You’ll recall that it’s been two years since the NBER dated the beginning of this Great Recession. That means the U.S. economy has been hemorrhaging jobs for TWO years now. We’ve got it bad and that ain’t good. Robert Reich, President Clinton’s former Labor Secretary has the “Truth about Jobs” in his blog entry today.
Unemployment will almost certainly in double-digits next year — and may remain there for some time. And for every person who shows up as unemployed in the Bureau of Labor Statistics’ household survey, you can bet there’s another either too discouraged to look for work or working part time who’d rather have a full-time job or else taking home less pay than before (I’m in the last category, now that the University of California has instituted pay cuts). And there’s yet another person who’s more fearful that he or she will be next to lose a job.
In other words, ten percent unemployment really means twenty percent underemployment or anxious employment. All of which translates directly into late payments on mortgages, credit cards, auto and student loans, and loss of health insurance. It also means sleeplessness for tens of millions of Americans. And, of course, fewer purchases (more on this in a moment).

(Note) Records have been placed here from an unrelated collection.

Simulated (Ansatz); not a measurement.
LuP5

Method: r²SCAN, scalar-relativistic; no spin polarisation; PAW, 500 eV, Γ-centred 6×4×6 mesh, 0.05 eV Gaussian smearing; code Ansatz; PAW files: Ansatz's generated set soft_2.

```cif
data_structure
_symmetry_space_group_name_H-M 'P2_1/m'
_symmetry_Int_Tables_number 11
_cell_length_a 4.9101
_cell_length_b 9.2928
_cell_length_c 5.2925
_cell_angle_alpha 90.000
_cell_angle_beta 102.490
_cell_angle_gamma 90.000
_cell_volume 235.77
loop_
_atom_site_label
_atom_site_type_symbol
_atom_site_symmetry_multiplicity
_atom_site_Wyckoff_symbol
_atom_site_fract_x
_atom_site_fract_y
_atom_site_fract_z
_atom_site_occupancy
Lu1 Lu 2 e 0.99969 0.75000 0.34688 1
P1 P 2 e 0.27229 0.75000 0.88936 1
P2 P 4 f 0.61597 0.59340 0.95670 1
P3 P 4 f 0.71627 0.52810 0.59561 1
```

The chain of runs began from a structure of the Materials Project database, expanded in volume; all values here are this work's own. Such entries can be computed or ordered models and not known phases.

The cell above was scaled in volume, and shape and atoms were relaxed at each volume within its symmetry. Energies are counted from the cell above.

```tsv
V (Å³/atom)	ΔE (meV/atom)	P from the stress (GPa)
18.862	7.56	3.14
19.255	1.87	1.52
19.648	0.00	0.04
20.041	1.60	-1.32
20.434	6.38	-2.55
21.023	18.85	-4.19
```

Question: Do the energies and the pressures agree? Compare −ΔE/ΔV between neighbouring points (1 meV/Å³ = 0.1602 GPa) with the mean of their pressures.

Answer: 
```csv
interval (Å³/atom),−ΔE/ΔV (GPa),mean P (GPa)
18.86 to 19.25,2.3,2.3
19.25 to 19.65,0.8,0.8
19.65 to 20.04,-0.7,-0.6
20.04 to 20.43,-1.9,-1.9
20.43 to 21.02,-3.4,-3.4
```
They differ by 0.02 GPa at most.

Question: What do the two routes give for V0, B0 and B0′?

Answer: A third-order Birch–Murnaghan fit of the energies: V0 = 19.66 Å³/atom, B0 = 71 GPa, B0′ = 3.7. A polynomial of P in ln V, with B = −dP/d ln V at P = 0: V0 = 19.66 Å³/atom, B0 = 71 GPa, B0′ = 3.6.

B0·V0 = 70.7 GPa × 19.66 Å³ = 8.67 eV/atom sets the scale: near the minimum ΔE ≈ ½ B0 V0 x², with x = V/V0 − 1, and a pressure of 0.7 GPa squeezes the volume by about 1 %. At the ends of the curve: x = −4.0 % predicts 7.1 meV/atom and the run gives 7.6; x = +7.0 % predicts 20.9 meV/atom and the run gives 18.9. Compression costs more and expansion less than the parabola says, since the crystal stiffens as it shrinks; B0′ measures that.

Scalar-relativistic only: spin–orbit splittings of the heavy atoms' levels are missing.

Unemployment of this magnitude and duration also translates into ugly politics, because fear and anxiety are fertile grounds for demagogues wielding the politics of resentment against immigrants, blacks, the poor, government leaders, business leaders, Jews, and other easy targets. It’s already started.
That’s right! Because of the way we actually count the unemployed, there are actually a lot more problems out there
than the unemployment rate measures. All you have to be is employed 1 hour of paid work and that dumps you into the ranks of employed. So that means if you’ve been furloughed, had your hours cut, or had to take up part time employment, you may be miserably underemployed, but your still employed. You also have to be have been actively searching for a job if you don’t have one for the last four weeks to stay in the ranks of the unemployed. You start giving up, you’re considered not in the labor force and by definition not eligible to join the numbers of the unemployed. (These are so-called discouraged workers.)
Our Dysfunctional Government
Posted: September 25, 2009 Filed under: Surreality, The Media SUCKS, U.S. Economy, Voter Ignorance | Tags: Corruption as an American Artform 1 Comment
It was the levees stupid!
I used to tell my students down here in New Orleans how smoothly things ran in Minneapolis compared to here until that Interstate Bridge fell into the river. Then I realized we were just the canary in the coal mine.
Still, it’s really hard to describe the degree of dysfunction surrounding all levels of government down here in Louisiana to any one that’s never actually lived here. It easily takes 15 – 20 minutes to get some one to respond to your 911 call. The New Orleans Parish Prison just got cited by the Justice Department has having such basic problems that they routinely violate prisoner’s civil rights. The roads are beyond terrible. What’s worse is the parade of people with government contracts and positions–many connected with ex Congressman Jefferson–who routinely skim money from nonprofits meant to help the city’s tremendous number of poor. Some of the worst scandals have involved the New Orleans Public School District where vendors, school board members, and a long time former school superintendent embezzled millions of dollars meant to educate our most vulnerable citizens. Thankfully, we have a justice department that is intent on cleaning out this hornet’s nest (with apologies to our basketball team). People down here have just gotten used to the situation so much that it makes you want to cry.
So, like I said, since I’d lived in Minneapolis which is a high tax but fairly functional part of the country, imagine my surprise when a portion of the of the interstate just dropped into the river. I thought they had only underfunded and underbuilt the levees down here. It turned out the problem is much bigger than that.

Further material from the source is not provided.